Fording the River. Constant Troyon, 1810-1865
Troyon, a member of the Barbizon group, was fascinated by the pastoral aspect of cattle in landscapes. While Ruisdael was the principal example for Rousseau and Diaz, it was to Cuyp, the Dutch cattle painter, that Troyon went for inspiration. These two paintings are part of the bequest of Mrs. W. H. Dunwoody.
The Beach at Trouville. Eugene Boudin, 1824-1898
Historically, Boudin is important as a link between the Men of 1830 and the Impressionists—more specifically, between Corot and Monet. If the public and the conservatives of the Academy ignored him, his art was understood and admired by his greatest confreres. “King of the skies,” Corot called him. Courbet, after watching him paint a canvas, exclaimed, “Truly you are one of the seraphim, for you alone understand the heavens!” Monet, in a letter to him in 1889, wrote “in recognition of the advice which has made me what I am.” The modest Boudin in turn gives much credit to Corot, Courbet and Jongkind for his own insight into the subtle truths of atmosphere.
Born at Honfleur, the son of a steamboat pilot, Boudin was a cabin-boy until the age of fourteen. In spare moments, he began to make sketches which revealed talent. Later he was able to devote more time to painting, although even beyond the age of fifty there were periods when he was obliged to turn day-laborer to keep himself alive. The greater part of his paintings represent scenes in Norman and Breton harbors showing quais and jetties with the bare masts of square-riggers fretted against gray skies. Some time after 1868 Isabey persuaded him to paint the fashionable watering places, and it was several years later that our Beach at Trouville must have been produced. Yet in reality his subject was always sky and atmosphere. The charm of his water, the depth and reach of his skies, with that marvelous subtlety of silvery grays, and violet grays, and leaden grays, his habit of painting always “en plein-air,” his way of using the brush, these things must indeed have influenced the younger Monet, and Monet's canvases dated around 1870 show a clear parallelism.

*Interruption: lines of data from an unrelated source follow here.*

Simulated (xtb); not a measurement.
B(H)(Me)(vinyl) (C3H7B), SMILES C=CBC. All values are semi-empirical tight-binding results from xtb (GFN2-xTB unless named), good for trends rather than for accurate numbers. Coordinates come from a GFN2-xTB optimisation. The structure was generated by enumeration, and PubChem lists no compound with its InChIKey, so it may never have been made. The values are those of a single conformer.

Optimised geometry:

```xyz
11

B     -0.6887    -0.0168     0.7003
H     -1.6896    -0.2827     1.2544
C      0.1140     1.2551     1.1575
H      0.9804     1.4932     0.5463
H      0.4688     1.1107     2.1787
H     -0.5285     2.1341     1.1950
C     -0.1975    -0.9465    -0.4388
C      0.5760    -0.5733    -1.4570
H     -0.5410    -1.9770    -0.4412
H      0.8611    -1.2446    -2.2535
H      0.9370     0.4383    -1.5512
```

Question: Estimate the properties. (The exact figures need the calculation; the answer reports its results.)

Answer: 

Geranium. Albert Andre, 1869-
Albert Andre is known especially for his charming flower pieces. These show the artist as a master of technique, gifted with a peculiar sensitiveness to value relations and an unusual color sense. He is particularly happy in securing an agreeable texture. He is a realist in intention, but combines truth of representation with beauty of design. In the Geranium, the emphasis is rather more upon decoration of the rectangular surface of the canvas than upon the representation of tri-dimensional form. The clear note of the salmon pink blossoms against the accompaniment of the carefully distinguished grays and the Venetian red in leaves, wall, and draperies is finely felt. Andre holds a distinguished position among painters of the contemporary French school.